Sunday, March 25, 2012

Assignments for Crazy People Part 3



Assignment 173: Pour yourself a bowl of salty pretzel Chex Mix cereal, complete with milk. If you like that one, try the same thing with a can of crushed Pringles.

Assignment 174: Type up an entire novel with the keyboard upside down so that you end up with three hundred pages of pure gibberish. Here is a sentence to get you started: "om s hplrin yhjr htpimf yjrtr ;obrf s honnoy."

Assignment 175: Get Robert Englund to re-enact all the Freddy movies without the makeup, without the claw, and dressed in a two piece suit. Bonus if you tell him not to cuss. "Take it to prime time, Beth!"

Assignment 176: Travel to London and ask the actor playing Doctor Who about Prescription Plavix. Ask the Doctor if Plavix is right for you.

Assignment 177: Go surfing or snowboarding on an ironing board. Not with an ironing board, but on it, so it's more painful.

Assignment 178: Train your body to wet the bed at night. Bonus if you do it at a friend's house.

Assignment 179: Keep a scrapbook of painful, depressing memories.

Assignment 180: Take photographs of family members crying and put them in an album.


Assignment 181: Don't save petty things like wedding photographs, your child's drawings, love letters, or anything trivial like that. Only save up cute advertisements you find in magazines and in the paper. You know, the stuff you never want to part with.

Assignment 182: Create a talk show for men where everyone talks while standing behind urinals for the entire duration of the program.

Assignment 183: It's never too early to try out a catheter.

Assignment 184: Put on a Darth Vader mask and dance on Alec Guinness' grave, yelling, "I beat you! I beat you! Hoo yeah! Who's more powerful now!"

Assignment 185: Get into a big argument with the president's wife on national TV.

Assignment 186: After the customer verifies all their account details, tell them you're the wrong company.

Assignment 187: Pretend to be a ninja in an Amish town.

Assignment 188: Chop down your neighbor's evergreen while dressed as a leprechaun. If someone yells at you, mesmerize them with a sprightly leprechaun jig.

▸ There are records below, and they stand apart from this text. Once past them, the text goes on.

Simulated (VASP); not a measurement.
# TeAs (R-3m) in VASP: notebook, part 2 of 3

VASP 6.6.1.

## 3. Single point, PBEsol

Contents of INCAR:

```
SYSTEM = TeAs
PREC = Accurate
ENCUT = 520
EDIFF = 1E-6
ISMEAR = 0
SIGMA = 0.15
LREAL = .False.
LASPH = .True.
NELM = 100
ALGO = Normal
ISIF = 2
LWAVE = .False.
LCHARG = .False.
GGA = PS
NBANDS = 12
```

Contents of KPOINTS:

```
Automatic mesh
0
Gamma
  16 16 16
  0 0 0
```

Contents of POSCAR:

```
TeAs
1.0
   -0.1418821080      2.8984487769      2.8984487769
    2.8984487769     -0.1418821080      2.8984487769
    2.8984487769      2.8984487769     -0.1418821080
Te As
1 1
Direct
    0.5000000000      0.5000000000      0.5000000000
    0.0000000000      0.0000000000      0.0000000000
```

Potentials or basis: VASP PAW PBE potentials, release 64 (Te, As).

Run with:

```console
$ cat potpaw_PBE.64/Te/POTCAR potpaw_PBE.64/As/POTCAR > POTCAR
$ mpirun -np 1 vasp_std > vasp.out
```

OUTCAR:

Assignment 189: Walk out of the bathroom with chocolate smeared all over your face and lick your fingers a lot.

Assignment 190: Try to hold up a bookshelf with tax brackets.

Assignment 191: Produce the video game: Rainbow Bright: Black Ops

Assignment 192: Attempt to sell Girl Scout cookies or other items to customers on the phone when it's not what your company sells.

Assignment 193: Start up a financial institution and print customer account numbers, credit card numbers, social security numbers and other personal information on every single piece of paper you send them, including advertisements.

Assignment 194: Grab a random panhandler off the street and make them your drinking buddy.

Assignment 195: Dress up like a robot and stand on a corner begging for money with a professionally printed sign. Bonus if you beg for batteries for your "dependent units" and your sign has flashing lights.

Assignment 196: Create a financial institution that reports "bad debt" on people's credit after they've been past due for two days or less...or because you feel like it.

Assignment 197: Drive down to a credit card customer's house to get a payment from them.

Assignment 198: Open a restaurant featuring Twinkie weiner dogs, Corn Pops and Pixie Stick sandwiches and other similar items.

Assignment 199: High five people while driving around in a crappy car.

Assignment 200: Go to a Planned Parenthood in a brown suit with a dolly full of empty cardboard boxes. Tell the secretary they're boxes of placentas or fetuses and ask for them to sign. Bonus points if you fill the boxes with bibles or anti-abortion literature.

Assignment 201: Tell customers scary things about fraud, like you're going to do it. When the customer verifies their security details, tell them "Aha! I got you now!" And then threaten to commit fraud on their account.

Assignment 202: Call a credit card company and give them no information but a number that's too short and has incorrect digits. Be elaborate in your description of the imaginary account, demanding answers to account questions.

Assignment 203: Answer calls at the office with "My mucus is thick!"

Assignment 204: Randomly flip people off for no reason.

Assignment 205: Tell a customer on the phone that you weren't listening to them. When they ask for a supervisor, hang up, or cold transfer them to Pizza Hut.